The AEC has processed more than $9.5m in claims from political parties and candidates.

The Australian Electoral Commission has processed more than $9.5m in claims from political parties and candidates who contested the federal election, including significant paydays for Clive Palmer’s United Australia Party and independent MP Zali Steggall.

Transparency register documents reveal 37 election funding claims valued above $10,000 have been lodged with the AEC including final determinations handing more than $640,000 to Mr Palmer’s UAP, which failed to win a seat.

Ms Steggall, who raised more than $1.1m from 1378 donors in her successful challenge to former prime minister Tony Abbott in Warringah, is expected to receive $100,253.

Ahead of the election funding claims cut-off on November 17, the AEC has granted interim election funding payments for Pauline Hanson’s One Nation, valued at $1.88m, and almost $42,000 for the Jacqui Lambie Network. AEC commissioner Tom Rogers determined that the interim claim lodged by One Nation be “accepted in part and refused in part”.

 
 

The Australian understands the overall total for election funding payments will be considerably higher once all claims are processed by the end of the year.

Almost $2.2m will be paid to the Australian Labor Party and Liberal Party of Australia through a calculation multiplying the total number of formal first-preferences votes received by the current election funding rate, which is $2.77 per vote.

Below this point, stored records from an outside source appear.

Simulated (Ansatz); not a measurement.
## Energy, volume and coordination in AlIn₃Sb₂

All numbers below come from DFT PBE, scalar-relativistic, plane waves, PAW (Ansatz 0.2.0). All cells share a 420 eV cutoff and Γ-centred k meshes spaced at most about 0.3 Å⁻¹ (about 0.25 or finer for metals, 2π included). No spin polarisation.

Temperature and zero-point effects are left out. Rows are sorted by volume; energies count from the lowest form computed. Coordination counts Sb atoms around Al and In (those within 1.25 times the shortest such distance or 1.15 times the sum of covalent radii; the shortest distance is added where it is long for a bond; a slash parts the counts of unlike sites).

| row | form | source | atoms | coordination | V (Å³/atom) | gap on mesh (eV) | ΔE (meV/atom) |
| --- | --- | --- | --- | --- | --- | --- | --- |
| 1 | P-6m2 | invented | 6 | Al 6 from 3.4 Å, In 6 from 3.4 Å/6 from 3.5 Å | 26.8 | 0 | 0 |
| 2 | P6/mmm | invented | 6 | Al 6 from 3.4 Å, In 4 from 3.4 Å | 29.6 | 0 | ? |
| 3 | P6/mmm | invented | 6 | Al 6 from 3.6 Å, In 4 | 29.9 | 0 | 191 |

The Nationals, Country Liberals and Greens will also receive significant returns on election expenditure.

Failed candidates Oliver Yates and Rob Oakeshott, who accepted donations from the Climate 200 funding vehicle bankrolled by prominent renewable energy activists, have had their funding claims confirmed at $14,420 and $61,154.

Mr Yates, the former Clean ­Energy Finance Corporation chief who claimed 8.98 per cent of the primary vote in his failed attempt to unseat Josh Frydenberg, raised $362,578 from 261 donors but listed a total electoral expenditure of $483,804. Mr Oakeshott received $105,000 from 350 donors, with a total electoral expenditure of $175,000.

Kerryn Phelps, who lost Wentworth to Dave Sharma, claimed 333 donations worth $218,690, with total electoral expenditure valued at $281,944. The AEC has approved a $70,144 payment to Dr Phelps.

In June, the AEC confirmed it had made initial election funding payments to parties and candidates totalling $584,640, for eligible ­recipients under its $10,080 automatic payment system.

These payments included candidates and parties who did not seek additional payment through claims demonstrating “electoral expenditure”. To be eligible for automatic payments, candidates and parties were required to have received 4 per cent of the formal first-preference vote.

An AEC spokesman said all ­determinations on candidate and party claims would be finalised by early December.

The AEC election funding guide states electoral expenditure is classified as that which was “incurred for the dominant purpose of creating or communicating electoral matter”.

“For a registered political party, a state branch of a registered political party, a candidate or a member of a Senate group, electoral expenditure is generally any expenditure incurred with its authority in relation to an election,” the guide says.

“There is no defined time in which the expenditure must be incurred so long as it can be demonstrated it was in relation to an election.’’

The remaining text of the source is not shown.